Although ML remained as the preferred training method for a long time. Recently, discriminative training techniques took over. It was demonstrated that they can lead to superior performance. However, this comes at the expense of a more complex training procedure.6 There are several discriminative training criteria such as Maximum Mutual Information (MMI), Minimum Classification Error (MCE), Minimum - Phone Error (MPE) and most recently Maximum Margin methods. All these different techniques share the idea of using the correct transcription and a set of competing hypotheses. They estimate the model parameters to “discriminate” the correct versus competing hypotheses. The competing hypotheses are usually obtained from a lattice which in turn requires the decoding of the training data. Model estimation is most widely done using the so-called extended Baum-Welch estimation (EBW).7
Recently, a better acoustic model was introduced that is a hybrid of HMM and Deep Neural Networks (DNN). The Gaussian Mixtures Models (GMM) are replaced with neural networks with deep number of hidden layers as shown in Fig. 4.
Fig. 4.HMM-DNN Model.
The DNNs have a higher modeling capacity per parameter than GMMs and they also have a fairly efficient training procedure that combines unsupervised generative learning for feature discovery with a subsequent stage of supervised learning that fine tunes the features to optimize discrimination. The Context-Dependent (CD)-DNN-HMM hybrid model as shown in Ref. 8 has been successfully applied to large vocabulary speech recognition tasks and can cut word error rate by up to one third on the challenging conversational speech transcription tasks compared to the discriminatively trained conventional CD-GMM-HMM systems.
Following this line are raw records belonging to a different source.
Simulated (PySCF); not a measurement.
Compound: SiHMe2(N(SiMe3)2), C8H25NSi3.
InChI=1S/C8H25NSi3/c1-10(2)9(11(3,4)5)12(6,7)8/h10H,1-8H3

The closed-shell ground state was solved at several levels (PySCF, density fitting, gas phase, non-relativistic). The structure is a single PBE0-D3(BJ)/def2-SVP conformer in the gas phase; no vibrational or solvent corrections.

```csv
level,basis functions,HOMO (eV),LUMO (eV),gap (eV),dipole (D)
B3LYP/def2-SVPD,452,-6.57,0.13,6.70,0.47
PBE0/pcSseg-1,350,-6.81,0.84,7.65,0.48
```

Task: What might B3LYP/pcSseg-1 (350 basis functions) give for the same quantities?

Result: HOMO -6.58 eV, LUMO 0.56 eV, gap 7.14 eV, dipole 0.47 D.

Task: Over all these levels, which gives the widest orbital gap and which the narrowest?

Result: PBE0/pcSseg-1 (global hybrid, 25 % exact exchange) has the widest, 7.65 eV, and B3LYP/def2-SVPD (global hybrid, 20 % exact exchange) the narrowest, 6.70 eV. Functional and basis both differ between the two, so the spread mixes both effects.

While the above summarizes how to train models, it remains to discuss the training data. Of course, using more data allows using larger and hence more accurate models leading to better performance. However, data collection and transcription is a tedious and costly process. For this reason, a technique called unsupervised or better lightly supervised training is becoming very popular. First, several hundred hours of speech are used to train a model. The model together with an appropriate confidence measure can then be used to automatically transcribe thousands of hours of data. The new data can then be used to train a larger model. All the above techniques (and more) are implemented in the so-cal...